Archiving Data From PostgreSQL to ClickHouse

Introduction

Every year, databases store more data than they did the year before. Also, regulatory requirements are forcing businesses to monitor all of their data and exercise control over its management and retention. This calls for efficient data management strategies.

Data archiving is the movement of inactive data from production systems to long-term storage or databases. Archival data is kept on databases or storage so it can always be reactivated.

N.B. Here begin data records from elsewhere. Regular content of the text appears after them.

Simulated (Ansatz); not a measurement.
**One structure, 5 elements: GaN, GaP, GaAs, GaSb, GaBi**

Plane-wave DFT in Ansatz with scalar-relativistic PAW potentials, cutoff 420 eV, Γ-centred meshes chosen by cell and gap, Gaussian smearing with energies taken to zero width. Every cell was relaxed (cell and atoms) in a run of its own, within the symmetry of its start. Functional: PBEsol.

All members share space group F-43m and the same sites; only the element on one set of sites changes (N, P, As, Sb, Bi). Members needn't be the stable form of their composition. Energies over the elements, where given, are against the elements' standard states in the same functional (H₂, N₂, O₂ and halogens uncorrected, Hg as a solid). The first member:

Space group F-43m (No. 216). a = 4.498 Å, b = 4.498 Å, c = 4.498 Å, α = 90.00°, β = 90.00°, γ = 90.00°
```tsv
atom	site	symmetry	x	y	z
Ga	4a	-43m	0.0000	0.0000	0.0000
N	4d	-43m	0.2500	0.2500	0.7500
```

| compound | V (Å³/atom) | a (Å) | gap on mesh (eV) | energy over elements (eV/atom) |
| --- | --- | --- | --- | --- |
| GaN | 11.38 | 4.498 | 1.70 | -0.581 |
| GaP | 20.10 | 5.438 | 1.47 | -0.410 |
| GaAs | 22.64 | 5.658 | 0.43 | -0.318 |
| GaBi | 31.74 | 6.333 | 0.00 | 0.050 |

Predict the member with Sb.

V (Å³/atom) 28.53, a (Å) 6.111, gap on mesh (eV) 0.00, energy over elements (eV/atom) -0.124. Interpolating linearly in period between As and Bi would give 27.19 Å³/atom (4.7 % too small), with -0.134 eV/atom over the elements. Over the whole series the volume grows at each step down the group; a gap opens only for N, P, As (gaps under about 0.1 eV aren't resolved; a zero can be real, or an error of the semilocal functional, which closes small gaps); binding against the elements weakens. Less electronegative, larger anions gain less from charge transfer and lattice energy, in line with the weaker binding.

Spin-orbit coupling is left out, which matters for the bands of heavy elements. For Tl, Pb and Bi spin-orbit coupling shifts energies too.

This article provides general information about data archiving and creates an example scenario showing data transfer from PostgreSQL to ClickHouse.

Importance of Data Archiving

A data archiving strategy is a crucial component of the data lifecycle management policy because it gives you a way to preserve data while adhering to a reasonable storage budget. It also helps improve performance in production systems. The main advantages of the data archiving solutions are:

  • Increase capacity
  • Reduce storage load and costs while increasing productivity
  • Meet compliance requirements
  • Centralize discovery
  • Make backup easy
  • Manage and tier data

Data Tiering

Data lifecycle management processes manage the entire lifecycle of data, from when data is created until it is deleted. The term “data tiering” arose from moving data around different tiers or classes of storage within a storage system but has now expanded to mean archiving data from any source to any destination. We can classify the data into 3 main groups within the scope of data tiering. These are:

  • Hot Data: Data is accessed frequently and generally stored on fast storage in transactional databases.
  • Warm Data: Data is accessed less frequently and used for analytics and reports. Stored in capacity-optimized databases or storage.
  • Cold Data: Data is rarely accessed for compliance reasons. Stored in cheapest storage systems and tapes.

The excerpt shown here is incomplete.